Data Model - Split Fact table depending on cardinality and frequent use?

jpratt · August 2, 2024, 1:28pm

The data model for the Power BI report for the Transportation call center ticketing system I built is attached. I got it as zoomed in as I can while including everything. A couple notes about it:

There are 2 Dates tables, one for tickets on the left and one for events on the right. I did try to use one table with inactive relationships and it just didn’t work for everything I needed.
You will note some tables about Charges and Charge Types in the middle-bottom. I actually turned the ticketing system into a billable services management system back in 2016. That is a whole other topic .
Events are linked to tickets by design (more below) but are generally separate in the data model. I replaced an initial data warehouse with this one report, and got 10 times the functionality with a tenth the effort.
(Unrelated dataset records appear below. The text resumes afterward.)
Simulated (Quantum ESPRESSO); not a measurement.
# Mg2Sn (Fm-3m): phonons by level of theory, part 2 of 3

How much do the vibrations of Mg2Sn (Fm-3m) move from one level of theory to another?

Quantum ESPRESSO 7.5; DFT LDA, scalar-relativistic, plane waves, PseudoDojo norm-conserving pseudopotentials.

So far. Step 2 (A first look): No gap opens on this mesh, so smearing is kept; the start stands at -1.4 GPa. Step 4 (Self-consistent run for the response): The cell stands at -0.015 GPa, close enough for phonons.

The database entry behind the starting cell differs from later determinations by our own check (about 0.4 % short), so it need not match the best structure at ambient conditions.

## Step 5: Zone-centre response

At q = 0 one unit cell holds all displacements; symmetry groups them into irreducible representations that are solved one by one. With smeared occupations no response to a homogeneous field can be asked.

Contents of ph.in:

Events from a data standpoint are actually exactly what they sound like - things that happened on a given date and time. By “under tickets” I mean that they are child records, and every ticket gets at least two - a Created and a Completed system-managed event. In between, users can log emails, phone calls, and other actions. There are also system events like “Approved” and “Denied” which are system-created based on user action.

I have extended (read: custom) info in the underlying system as shown below (tables with the red line next to them). If I wanted to analyze tickets by the custom info, I would import the extended table data into the data model as a fact table linked to Tickets by ticket_id and then create measures and visuals specific to that ticket type (i.e. Accidents, Field Trips, etc.).

Check this info out and let me know if you have any other questions. Always happy to share.

John

JulieCarignan · August 2, 2024, 7:17pm

So interesting @jpratt, thanks for sharing your model!
You’ve done a lot with that model! It’s great to see. I see it’s in the Transportation domain. By coincidence, that’s the context in which I’m working too: an IT service delivery team for a transportation agency.

If you wanted to analyze tickets by that info, you said you’d import the extended (custom) info into the data model. Wouldn’t you then run into the situation I’ve tried to avoid: slowing the refreshes and performance of your existing, standard analyses that I assume must be robust and snappy?

That’s why I’ve wanted to segregate the refreshes of the extended tables by having them in a separate model except when they’re needed. Would you do that? Would you do it as Heather has proposed?

Julie

Keith · August 2, 2024, 8:20pm

don’t see the last message its blank screen

jpratt · August 2, 2024, 8:24pm

@JulieCarignan,

For Power BI in the cloud (i.e. the service), very large data sets/models, and/or if frequent (i.e. hourly or more often) refreshes are needed, what Heather is suggesting is what I would do. The custom, or extended, data aligns with an extended data model. There is also an added benefit of being able to isolate any one extended data refresh for optimization, testing, etc. That organic alignment will result in easier maintenance and adaptation of the model over time.

For example, further customization of one of the extended ticket types in the source system would only require modifications of the associated extended data model/refresh, leaving everything else alone. Coupled with a workspace app binding all related reports into one UI, this is an extremely adaptable solution design.

For my situation, I am working with Power BI Report Server on-prem mostly, and only need nightly refreshes of the data models. I do not use Direct Query on-prem primarily because time intelligence does not work with it and secondarily because it may have a performance impact on the report and/or source system. In addition, on-prem does not support shared or multiple datasets.

At this point, I have 788,000+ tickets and 2.7 million+ events in my data source. My data model refresh takes 1 minute, 4 seconds running at 1 AM . If I needed any extended data in my particular model, I would just add a new mini-fact table (snowflake style) within the existing data model.

Technically, the overall reporting data structure is the same for both approaches - a snowflake schema. The actual mechanics of surfacing the data differ, but the measure and visual creation would effectively work the same or very similarly.

I’d say forge ahead with Heather’s mechanics.

John

JulieCarignan · August 2, 2024, 8:58pm

To get that fast refresh, @jpratt, are you doing incremental refresh?

I’ll have to think about the factor you stated: “on-prem does not support shared or multiple datasets.”

My data source is an on-prem SQL server database.

Thanks again for another very informative answer, John.

Julie

jpratt · August 6, 2024, 12:33pm

@JulieCarignan,

It’s not incremental! Part of the performance may be that the Power BI Report Server installation is on the same SQL Server as the source data. I have another large data model loaded from our ERP system on a different DB server that takes 2 minutes 22 seconds.

By “on-prem” I meant Power BI Report Server. If you are using the Power BI cloud service, your data source is on-prem, and you are using the premium data connector to access the data from the service, you should be fine with multiple datasets. We don’t have premium licensing, so even though we do have the Power BI service for one of our divisions, I cannot access on-prem data from it. Like running a marathon with both hands tied and one leg out of commission.

John